It's nice that the Democrats say that the Justice Department "should not launch federal prosecutions," but that's fundamentally meaningless as a policy proposal. Remember all the screaming that President Donald Trump has too much influence over a Justice Department some believe should be operating independently? Shifting marijuana so that it's in a less restrictive schedule in the Controlled Substances Act will still give the Justice Department plenty of reasons to go after marijuana users and dealers should they choose to.

And while the Justice Department isn't a huge driver of marijuana arrests and prosecutions these days, it does still happen, particularly when people are caught trying to transport marijuana across state lines from states where it has been legalized to states where it has not been. Just in June, for example, the Drug Enforcement Administration filed federal charges against an attorney they caught allegedly conspiring to fly cannabis oil across the country from California in a private Learjet for sale elsewhere. The man now faces a mandatory minimum sentence of five years in prison if convicted.

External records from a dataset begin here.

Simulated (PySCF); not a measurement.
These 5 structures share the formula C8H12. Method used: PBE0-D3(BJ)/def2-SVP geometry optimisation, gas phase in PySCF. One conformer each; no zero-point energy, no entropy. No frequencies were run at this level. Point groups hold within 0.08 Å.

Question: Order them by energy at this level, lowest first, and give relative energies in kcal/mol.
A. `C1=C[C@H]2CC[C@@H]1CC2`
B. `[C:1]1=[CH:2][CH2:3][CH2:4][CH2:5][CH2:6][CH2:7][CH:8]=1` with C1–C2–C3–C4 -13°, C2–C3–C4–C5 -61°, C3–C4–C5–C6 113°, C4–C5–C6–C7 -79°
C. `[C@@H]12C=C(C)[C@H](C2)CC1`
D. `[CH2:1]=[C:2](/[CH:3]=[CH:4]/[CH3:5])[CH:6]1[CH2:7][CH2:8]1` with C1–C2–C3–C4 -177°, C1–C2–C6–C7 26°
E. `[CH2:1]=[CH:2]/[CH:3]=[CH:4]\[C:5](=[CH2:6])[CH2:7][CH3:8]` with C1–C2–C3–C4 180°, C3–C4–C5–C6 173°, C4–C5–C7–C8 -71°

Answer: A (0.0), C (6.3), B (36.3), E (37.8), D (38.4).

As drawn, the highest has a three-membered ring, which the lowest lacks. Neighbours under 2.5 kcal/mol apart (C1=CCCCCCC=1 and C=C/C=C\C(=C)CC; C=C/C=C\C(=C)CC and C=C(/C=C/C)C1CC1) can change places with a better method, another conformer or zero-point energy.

On the state and local level, marijuana offenses still account for 40 percent of drug-related arrests. And the vast majority of those arrests (more than 90 percent) are for possession, not manufacture or sale.

These aren't small numbers, but Biden, after all these years, is still resistant to full marijuana legalization. He brags about being a leader in publicly embracing gay marriage, reversing his old position against it and embracing it in 2012—even before President Barack Obama would publicly do so.

But with marijuana, Biden's historical support of harsh criminal justice tactics has weakened but not faded. And it appears that the Democratic leadership is unwilling to force Biden to accept the reality that Americans would strongly prefer marijuana to be fully legalized, not just decriminalized. While decriminalization is an improvement, it leaves in place mechanisms for unequal enforcement, and research shows that black people are more likely to still be arrested or punished for marijuana possession than white people in states where marijuana has only been decriminalized. And overall, according to the American Civil Liberties Union, marijuana arrest rates in states where the drug has been decriminalized are about eight times higher than in states where it has been fully legalized.

The federalist component of the platform is laudable from a libertarian perspective, if for no reason other than continued state-level legalization shows that the world isn't ending in states that have given the citizenry permission to toke up. Their successes should make other states less afraid to follow suit. It's not unlike how state-level recognition of gay marriage showed that it was ultimately not a big deal and as the public saw more of these relationships and families, resistance largely crumbled away.

Nevertheless, it's absurd for the Democratic Party to want to use the current activism for criminal justice and police reform as a contrast to Trump's cheerleading for crackdowns, but they can't even force Biden to accept the simplest and most popular of drug war reforms that will—in very profound and important ways—reduce overpolicing of black communities.